Annuities and Divorce

Ginsburg on Divorce-and-retirement

Lize de la Harpe, Legal Adviser: Glacier by Sanlam, 8 April 2014

The question often arises why a spouse can’t claim from an annuity in the case of a divorce. The answer lies in the applicable legislation – specifically the Pension Fund Act and the Divorce Act.

Pension Funds Act 24 of 1956

The aim of section 37A of the Pension Funds Act is to protect a member‟s pension benefits from his/her creditors, and it expressly limits a fund‟s ability to deduct amounts from a member‟s pension benefit.
As a general rule, a fund may only make a deduction from a member‟s benefit if such a deduction is allowed in terms of the Pension Funds Act, the Income Tax Act and the Maintenance Act. This general rule is, however, subject to the exceptions set out in section 37D. Section 37D(1)(d) states a registered fund may “deduct from a member’s benefit or minimum individual reserve (as the case may be) any amount assigned from such benefit or individual reserve to a non-member spouse in terms of a decree granted under section 7 (8) (a) of the Divorce Act, 1979 (Act No. 70 of 1979)”.

Section 37A of the Pension Funds Act must therefore, in the context of divorce proceedings, be read together with the applicable sections of the Divorce Act.

Divorce Act 70 of 1979

Section 7(7) of the Divorce Act provides that a ‘pension interest’ (as defined in section 1) will be deemed to be a part of the assets at divorce:

“7) a) In the determination of the patrimonial benefits to which the parties to any divorce action may be entitled, the pension interest of a party shall, subject to paragraphs (b) and (c), be deemed to be part of his assets”

If one looks at the wording of section 7(7) it is clear that the non-member spouse is only entitled to a portion of the member spouse‟s notional benefit if it qualifies as “pension interest” as defined. It is therefore important that one understands what is meant by “pension interest” when preparing a settlement agreement or drafting a divorce order.

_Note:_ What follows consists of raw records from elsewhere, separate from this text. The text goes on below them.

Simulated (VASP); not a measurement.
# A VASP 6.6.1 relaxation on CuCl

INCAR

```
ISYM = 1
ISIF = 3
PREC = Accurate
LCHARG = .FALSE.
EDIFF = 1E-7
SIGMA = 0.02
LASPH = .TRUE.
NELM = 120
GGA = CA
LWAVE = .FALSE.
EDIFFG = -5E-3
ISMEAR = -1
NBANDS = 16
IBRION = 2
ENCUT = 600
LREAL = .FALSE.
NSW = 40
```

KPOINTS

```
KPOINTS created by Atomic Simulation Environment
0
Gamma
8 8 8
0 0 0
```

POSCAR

“Pension interest” is defined in section 1 as referring to the benefits to which such member would have been entitled in terms of the rules of the fund if his membership of the fund would have been terminated on the date of the divorce on account of his resignation from his office. Simply put: it refers to a notional benefit that would have been payable to the member spouse had his membership terminated at the date of divorce.

So what this means is that the member spouse must still hold a pension interest in the fund as at the date of divorce. If a resignation benefit had already become payable to him before the divorce, clearly he could not again be deemed to become entitled to a resignation benefit at the date of divorce. He would therefore no longer have a “pension interest” for the purposes of sections 7(7) and 7(8) of the Divorce Act read together with section 37D(4)(a) of the Pension Funds Act.

Section 7(8), read together with section 37D(4)(a) of the Pension Funds Act, sets out certain conditions with which a divorce order must comply in order for the fund concerned to be able to give effect to a non-member spouse‟s claim.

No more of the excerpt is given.